Junior point guard Crystal Dangerfield reached 20 points for the second time this season. Each time came against Temple. Photo by Charlotte Lao/The Daily Campus
Scoring 100 points is not easy to do. Even with the big-three of Katie Lou Samuelson, Napheesa Collier and Crystal Dangerfield, the Huskies had not reached the century mark in a game this season. Then Wednesday night’s drubbing came against ECU, when the Huskies scored 118 points and Saturday afternoon, UConn racked up 109 points against Temple.
“All of a sudden now the points pile up. I think things are moving a little bit smoother,” UConn head coach Geno Auriemma said. “Although, I don’t know that the first quarter was as smooth as I’d like it to be. But we’re getting good shots, the ball is moving well, people are being unselfish, like they usually are.”

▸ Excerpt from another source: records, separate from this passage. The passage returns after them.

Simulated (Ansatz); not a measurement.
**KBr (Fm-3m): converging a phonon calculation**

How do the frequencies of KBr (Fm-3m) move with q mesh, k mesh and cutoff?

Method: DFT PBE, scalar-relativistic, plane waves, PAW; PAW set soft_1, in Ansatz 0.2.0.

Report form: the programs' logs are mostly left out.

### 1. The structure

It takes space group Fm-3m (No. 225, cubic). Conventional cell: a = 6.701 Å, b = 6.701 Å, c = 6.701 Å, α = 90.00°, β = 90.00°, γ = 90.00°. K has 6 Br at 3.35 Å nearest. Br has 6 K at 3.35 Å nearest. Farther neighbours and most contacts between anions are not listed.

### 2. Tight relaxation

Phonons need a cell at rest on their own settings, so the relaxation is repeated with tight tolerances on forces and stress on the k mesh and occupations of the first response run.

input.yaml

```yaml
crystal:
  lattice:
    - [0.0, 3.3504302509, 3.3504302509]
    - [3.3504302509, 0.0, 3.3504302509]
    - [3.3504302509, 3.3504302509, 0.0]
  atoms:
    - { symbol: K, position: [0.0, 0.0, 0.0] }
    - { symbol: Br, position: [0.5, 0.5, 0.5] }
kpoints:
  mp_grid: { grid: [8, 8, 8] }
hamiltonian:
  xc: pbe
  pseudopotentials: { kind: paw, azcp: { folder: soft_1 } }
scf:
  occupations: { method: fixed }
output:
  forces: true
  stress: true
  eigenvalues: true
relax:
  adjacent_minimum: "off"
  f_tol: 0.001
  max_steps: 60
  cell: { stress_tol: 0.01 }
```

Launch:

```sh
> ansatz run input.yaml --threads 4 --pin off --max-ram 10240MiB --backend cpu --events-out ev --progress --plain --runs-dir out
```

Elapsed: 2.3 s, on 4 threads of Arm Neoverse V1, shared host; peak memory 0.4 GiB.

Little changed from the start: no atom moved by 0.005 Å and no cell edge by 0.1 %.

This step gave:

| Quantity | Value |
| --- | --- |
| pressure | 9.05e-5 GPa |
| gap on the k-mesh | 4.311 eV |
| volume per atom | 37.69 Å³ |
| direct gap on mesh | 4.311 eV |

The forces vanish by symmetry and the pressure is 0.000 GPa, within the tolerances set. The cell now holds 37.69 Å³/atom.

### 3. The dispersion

The Huskies (21-2, 10-0 AAC) did get off to an inauspicious start against Temple (8-15, 4-6 AAC), but there was a sense that the team would turn it around. And they began to click at the 6:30 mark when they were down 9-7. Collier answered a Mia Davis layup, with one of her own to tie the game. At that point the Huskies went on a 7-0 run thanks to creating easy buckets and forcing turnovers.
Dangerfield was the gasoline and Collier was the engine that catapulted UConn to the 109- 74 victory. The senior earned her seventh-straight game of 20 plus points, finishing with 30 points, 14 rebounds and six assists. At this point of the season, with Collier putting up remarkable numbers, it is reasonable to wonder if she is worthy of the National Player of the Year award.
“I don’t know that there is a better player anywhere that does as much every night,” Auriemma said of Collier’s strong performance. “I’m sure people have already made up their mind who the best player in the country is or who the National Player of the Year is, whatever, any of that. I just don’t know that there is any one that, on every single night, does all the things that Pheesa does.”
Collier is coming off a strong performance against ECU, when she scored 21 points on a perfect 10-for-10 from the field. Coming into the game, Collier was tied for second in the conference for scoring (18.9 ppg) with teammate Katie Lou Samuelson, second in rebounding (9.7) and second in field goal percentage (.596). Collier said that she has gained confidence by building trust with her teammates.
“I feel like if I get the ball, there is not a lot of people who can stop me,” Collier said. “What I take most pride in, is that my teammates think that. So they know that I’ll come through for them if they put me in a certain position and I know they’ll do the same if I put them in a certain position.”
Dangerfield put together another strong performance as not only the team’s leading distributor, but also as the second-leading scorer with 22 points. The point guard was doing her typical no-look and behind-the-back passes, which drew admiration from the crowd, but she was connecting on 3-point attempts from way downtown as well. Auriemma said that her shots are starting to fall in the games after shooting impeccably in practice.
Dangerfield landed awkwardly late around the eight-minute mark of the fourth quarter. However, she said she is fine and good to go.




UConn shot over 60 percent from the field as a team against the Owls. Photo by Charlotte Lao/The Daily Campus
When the team had 35 assists against ECU, Auriemma said that was “fairy-tale land.” But the Huskies were able to come close with 31 Saturday, and that is a testament to the team’s willingness to locate the open man and continue to make the next pass.
“One of the best things that you can do when you have the ball in your hands all the time is, put the ball in somebody else’s hands for an easy shot,” Auriemma said of Dangerfield’s unselfishness on the court. “And all the great guards that we’ve ever had have been able to do that.”
The play that signified passing excellence at its pinnacle came around the three-minute mark of the third quarter to cap off a 12-0 run to put UConn up 80-55. Christyn Williams drove to the lane aggressively, kicked the ball out to Walker, who kicked it out to an open Dangerfield, who then dished it to an even more open Samuelson, who drained a 3-pointer. It was a play that Collier recalled detail-for-detail later on and it goes to show what is truly important for this team. It is about working together for a common goal, as several players have said.
With a talented South Carolina team coming to Hartford for a crucial game Monday night, UConn knows that that have to continue their aggressiveness and match South Carolina’s physicality.
“It’s going to be huge because they are going to come in and try to be physical with us, take some things away,” Dangerfield said about Monday night’s opponent. “And we haven’t really done well when teams take away our first look. So it’s going to big that we, again, share the ball. We’ve done that great the last two games.”